The role of the CIO in Digital Transformation. Introducing Digital Product ManagementXavier Serres Escoda, CIO Danone Brazil & Digital Marketplace Product Group Leader Americas, Danone

 “Only” 13 years ago. Do you remember how you used to plan your holidays, consumed media content, or communicate with your friends? It’s rather difficult since at that time neither Airbnb, Spotify, Netflix, nor Instagram did not exist, or at best, were at a very early stage of their successful journey. The disruption that we all faced with the arrival of these tech-based services was a real Digital Transformation for mankind and, sooner or later, this arrived in all our companies.

Digital transformation is driven by innovations that changed the traditional power balance in most markets and also in our personal sphere. Suddenly, we consumers increased our influence and power when we became Internet actors and started rating products and services. Moreover,  companies need to be ready to face new competitors migrating from other markets. Nowadays we can all innovate by taking fewer risks (cloud computing, low-code, etc), accelerating, and democratizing innovation itself. Thanks to technology we have more data and, nowadays, data is more available than ever … Hence, different markets and companies might be forced to rethink their value proposition to survive and stay competitive.

To sum up, I would say that digital transformation is not about technology but about business and the way we adapt our business to social changes driven by technology; Creating new corporate strategies to succeed in such a volatile environment and new leaders that would digitally operate our companies.

How should the CIO adapt him/herself? First, we would agree that Digital Transformation is both a challenge and an opportunity for the CIO: the challenge comes when the CIO and the entire IT department are demanded by the whole organization in areas that were traditionally out of our scope. The opportunity comes exactly in the same direction.

In this new environment, we quickly learn how our old ways of working are not matching anymore with today’s business requirements: Now it’s easier to innovate, but not with the classical waterfall, data is more available than ever but businesses do not know what they need from all these data and without accurate requirements IT is lost. Digital Transformation is the final trigger for IT departments to evolve.

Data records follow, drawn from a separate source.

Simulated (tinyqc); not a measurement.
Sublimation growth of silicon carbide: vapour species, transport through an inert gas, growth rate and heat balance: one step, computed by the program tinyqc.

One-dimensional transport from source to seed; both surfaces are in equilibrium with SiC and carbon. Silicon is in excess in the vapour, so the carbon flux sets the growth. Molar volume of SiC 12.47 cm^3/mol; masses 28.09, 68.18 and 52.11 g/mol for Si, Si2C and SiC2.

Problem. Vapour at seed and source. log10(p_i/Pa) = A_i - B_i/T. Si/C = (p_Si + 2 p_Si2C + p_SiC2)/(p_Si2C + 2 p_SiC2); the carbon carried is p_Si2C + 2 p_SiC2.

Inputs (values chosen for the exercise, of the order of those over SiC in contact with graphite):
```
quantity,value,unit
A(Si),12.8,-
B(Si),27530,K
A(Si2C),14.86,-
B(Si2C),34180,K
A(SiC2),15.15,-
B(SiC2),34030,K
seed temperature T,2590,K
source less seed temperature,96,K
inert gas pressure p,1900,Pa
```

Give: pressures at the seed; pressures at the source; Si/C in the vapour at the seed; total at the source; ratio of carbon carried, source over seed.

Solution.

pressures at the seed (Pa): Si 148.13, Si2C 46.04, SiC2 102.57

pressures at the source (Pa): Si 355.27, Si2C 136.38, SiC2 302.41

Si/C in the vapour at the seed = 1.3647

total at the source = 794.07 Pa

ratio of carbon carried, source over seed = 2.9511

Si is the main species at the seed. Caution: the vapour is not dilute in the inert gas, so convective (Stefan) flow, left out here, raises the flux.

And when we, CIOs, embrace this reality, is when we can materialize the opportunity. Walking together with business -when not leading- on the digitization journey will portray IT departments as enablers for value creation, not any longer as a cost in our P&Ls.

Hence, we will need to focus on value creation and will require to be customer-centric. It’s not about IT departments having to deliver requirements anymore, instead, it’s about co-building a product or service to solve a problem. It’s not about IT delivering a project and immediately transferring ongoing activities to a partner and moving to another project with associated transfer gaps causing a lack of knowledge efficiency opportunities instead, it’s about building a long-term product lifecycle that will generate greater engagement with its business. With this in mind, I’d like to introduce the concept of Digital Product Management as a framework to achieve this new step in IT department delivery.

A digital product would be something we’d like to sell to the market because it adds value to its customers, suppliers, employers, or its internal business functions. It’s a value capsule that we’ll manage considering the product’s entire lifecycle, co-owning it with the rest of the business to maximize its generated value.

So, now that we don’t have a go-live date (because we’re product-centric, not project), where everything needs to be ready because we’re managing the long-term, we can plan a first partial delivery to validate the hypothesis, get feedback, and develop our product to a second incremental step. 

Having periodic and frequent deliveries will be beneficial in a number of scenarios: generated value can be confirmed or the roadmap could be adjusted, the risk is reduced since the number of changes introduced at every iteration is smaller, feedback on ways of working can be applied to maximize efficiency and team well-being, and finally, customer’s needs are more easily fulfilled.

A key role in this transformation is the Digital Product Manager (Product Owner in some organizations). The main purpose of this role is to have a permanent focus on the product, and especially, on the problem that should be solved. This is a hybrid role that must navigate between business functional understanding and technical delivery. Digital Product Manager must create genuine connections with business stakeholders to capture the value to be delivered and then work with technical roles to translate them into features. It also has to create certain conditions that will allow the team to feel they’re solving a problem, not simply coding specs. 

Some of the required soft skills for a DPM would be Passion for the product and its customers; Transparency to build genuine connections with stakeholders that we previously described; Curiosity to stay connected with new market or tech trends that would increase value for his/her product.

“Pivoting to Digital Product Management could help develop the existing IT functional roles to transform IT departments and become the Digital Transformation enabler, which all companies are looking for.”

A common discussion is the possible allocation of all of these roles: IT? Functional business areas? A specific area?

I personally envision an opportunity for all of us, to play the CIO role: If we believe DPM will bring value to the company and our customers, let’s start working on it little by little, however, without hesitation. Consider DPM as our product, building a first version of it and evolving the concept together with business, if long-term the digital product managers are transferred to other areas or a new area is created, It’s fine: the company will be embracing the concept and IT will be perceived as the key enabler for its transformation.

Digital Transformation is bringing an excellent opportunity for IT departments to shine and show real value for their organization to evolve current business models into others that will maximize value for customers. Hence, adapting traditional ways of working into more collaborative and reducing risk through frequent incremental deliveries. Pivoting to Digital Product Management could help develop the existing IT functional roles to transform IT departments and become the Digital Transformation enabler, which all companies are looking for.